Tuesday, October 22, 2013

An Alamo hero's home in Alabama

William B. Travis home in Alabama
The historic home of William Barret Travis still stands in the unincorporated community of Perdue Hill, Alabama.  The future commander of the Alamo lived here in 1828-1830.

The house was built in around 1820 in the once thriving river port of Claiborne, about 1 1/2 miles west of its current location. In 1828, William B. Travis and his new bride, Rosanna Cato Travis, moved into the charming little cottage.  Their son, Charles Travis, was born there and the future hero of the Texas Revolution practiced law, ran a newspaper and served as an adjutant in the Alabama State Militia while he lived in the home.
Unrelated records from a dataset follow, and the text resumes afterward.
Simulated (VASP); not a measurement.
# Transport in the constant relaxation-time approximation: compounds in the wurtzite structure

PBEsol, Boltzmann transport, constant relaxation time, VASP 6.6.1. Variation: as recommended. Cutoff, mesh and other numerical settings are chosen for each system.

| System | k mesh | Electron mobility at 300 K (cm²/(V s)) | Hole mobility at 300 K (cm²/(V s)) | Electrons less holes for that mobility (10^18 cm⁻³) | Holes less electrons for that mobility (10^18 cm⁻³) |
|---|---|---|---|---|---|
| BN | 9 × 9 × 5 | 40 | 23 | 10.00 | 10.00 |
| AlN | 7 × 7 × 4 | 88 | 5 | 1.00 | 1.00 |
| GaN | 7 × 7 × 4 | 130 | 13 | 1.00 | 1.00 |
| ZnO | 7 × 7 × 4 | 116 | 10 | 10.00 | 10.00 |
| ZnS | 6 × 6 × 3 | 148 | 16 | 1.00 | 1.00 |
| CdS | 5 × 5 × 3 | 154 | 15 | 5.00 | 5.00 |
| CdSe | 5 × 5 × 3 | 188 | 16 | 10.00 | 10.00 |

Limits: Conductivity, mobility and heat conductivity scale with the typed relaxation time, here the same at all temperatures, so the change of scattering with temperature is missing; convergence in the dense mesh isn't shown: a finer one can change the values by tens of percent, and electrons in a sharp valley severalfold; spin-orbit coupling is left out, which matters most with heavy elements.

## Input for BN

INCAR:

Travis was only 19 years old when he and Rosanna were married, but by then had been educated at academies in Sparta and Claiborne and entered the practice of law in the office of James Dellet. That he was popular among his neighbors is evidenced by his election to a post in the state militia (forerunner of today's National Guard).  In those days, militia officers were elected.

The Alamo in San Antonio, Texas
After only two years of marriage and when his young son was only one year old, however, Travis suddenly left Claiborne.  The cause of his sudden departure is debated to this day.  Some say he was so severely in debt that he was unable to meet his obligations.  Others say his decision to lead was the result of marital strife with Rosanna.  The cause also could have been a case of the "Texas Fever." Men from all over the United States then were flocking to Texas hoping to make fortunes for themselves.

Regardless of why he left Alabama in early 1831, Travis became the heroic commander of the Alamo who inspired the world with his determined promise of "Victory or Death!"  He, of course, died at the Alamo alongside James "Jim" Bowie, David Crockett and other heroes on March 6, 1836.